Avner Cohen and Joseph Cirincione on the Nuclear Summit

The historic two-day nuclear summit is getting underway in Washington but not without a few, if not many, questions hanging over the event.

One of the most controversial developments in the days leading up to the meeting was Benjamin Netanyahu’s decision not to participate in the meeting. According to Avner Cohen’s op-ed in Haaretz published yesterday entitled Israel missing a chance at nuclear global legitimacy, Netanyahu pulled out “after being told that a number of Arab leaders would vilify Israel’s nuclear policy and refusal to sign the treaty.” Cohen, who is the author of the forthcoming book The Worst-Kept Secret: Israel’s Bargain with the Bomb, laments the prime minister’s decision and argues that it reflects the weaknesses of its policy of nuclear opacity.

Cohen concludes his op-ed writing:

Opacity is widely perceived as concealment, an act of covering up a secret that cannot be revealed to the public. Today, however, the secret is known to all, so it’s unclear why it must remain wrapped in ambiguity. In a world demanding that Iran speak the truth over its nuclear activity, ambiguity is seen as a bizarre relic from the past.

If Israel’s prime minister feels he cannot uphold the country’s opacity policy at a relatively friendly international forum, it seems this policy is in real trouble. If he is worrying about stumbling into a nuclear ambush and cannot rely on understandings on nuclear issues reached with the U.S. government, it seems Israel’s diplomatic crisis with Washington is much deeper than we had imagined.

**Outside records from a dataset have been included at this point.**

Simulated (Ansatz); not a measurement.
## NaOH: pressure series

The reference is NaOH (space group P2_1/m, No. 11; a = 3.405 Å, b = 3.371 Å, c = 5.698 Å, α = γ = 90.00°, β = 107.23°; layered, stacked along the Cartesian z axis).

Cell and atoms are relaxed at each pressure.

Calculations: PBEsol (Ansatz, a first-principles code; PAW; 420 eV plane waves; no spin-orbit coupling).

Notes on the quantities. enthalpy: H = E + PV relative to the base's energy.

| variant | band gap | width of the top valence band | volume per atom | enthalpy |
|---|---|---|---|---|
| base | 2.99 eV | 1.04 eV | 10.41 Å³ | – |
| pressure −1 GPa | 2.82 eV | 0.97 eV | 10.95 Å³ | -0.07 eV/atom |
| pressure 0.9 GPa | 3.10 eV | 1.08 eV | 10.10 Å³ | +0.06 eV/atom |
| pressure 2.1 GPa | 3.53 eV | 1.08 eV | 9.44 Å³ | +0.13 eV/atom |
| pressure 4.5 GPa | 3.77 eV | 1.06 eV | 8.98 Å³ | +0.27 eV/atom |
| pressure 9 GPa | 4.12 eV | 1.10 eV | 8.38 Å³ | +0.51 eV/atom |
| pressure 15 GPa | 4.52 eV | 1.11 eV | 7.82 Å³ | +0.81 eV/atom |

Cohen also talked about Netanyahu’s decision in an interview with RT America:

Also commenting on the nuclear summit was Joseph Cirincione, author of Bomb Scare: The History and Future of Nuclear Weapons. In an interview with NPR’s Weekend Edition, Cirincione talks about how recent moves by the Obama Administration to reduce the U.S. nuclear arsenal and are key to preventing nuclear terrorism and to the success of this week’s summit. In the interview Cirincione says:

In order to convince other countries that they have to undertake new obligations to stop proliferation, to stop nuclear terrorism, you’ve go to show them that you are also undertaking your own obligations. It won’t work if they think this is part of a double standard, that we get to keep our nuclear weapons forever, make new improved weapons, but we’re asking them never to acquire and to stop other people from acquiring them. It just won’t work. Historically it hasn’t worked that way.